So David outside of gay and lesbian issues, first of all no one should get fired because they are gay or lesbian period. But when you set these laws up my experience with these laws are you create a protected class. And I speak as someone who started a one man handyman business in Albuquerque in 1974 and grew it to over a thousand employees... I’ll tell you because of our laws that we passed on safety issues that this whole notion of whistle blower legislation it sounds great but the reality is... employees that were horrible declared themselves to be whistle blowers in the safety category or they declared themselves an alcoholic because of legislation [feedback] the American for Disabilities Act... I want that person who breaks a window breaks a windshield with a rock prosecuted on the basis that they threw a rock through a windshield not because they were motivated by hate.

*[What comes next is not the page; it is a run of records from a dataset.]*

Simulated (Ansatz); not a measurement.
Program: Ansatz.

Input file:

I may have vetoed more legislation than the other forty-nine governors in the country combined. And it wasn't just saying, "no," it was really looking at what we were spending our money on and what we were getting for the money we were spending. And I really do believe in smaller government, I really believe that there are consequences of legislation that gets passed and maybe it isn't in our best interest to pass all the legislation that we pass, that it layers bureaucracy on transactions that aren't made any safer by you and I, but that just end up making it so much more cumbersome, so much more burdensome, and ends up adding a lot of money as opposed to the notion of liberty and freedom and the personal responsibility that goes along with that... My entire life I watched government spend more money than what it takes in and I just always thought that there would be a day of reckoning with regard to that spending, and I think that day of reckoning is here, that it's right now, and it needs to be fixed... But what I said then and I'll say now, I think that Republicans would gain a lot of credibility in this argument if Republicans would offer up a repeal of the Prescription Health Care Benefit that they passed when they had control of both houses of Congress and ran up record deficits.

BRAC, in the mid-90s suggested that 20 percent more U.S. bases, in fact, could be cut. That hasn’t taken place because the political will hasn’t been there to accomplish that. We would bring that to the table, a 20 percent reduction in military spending.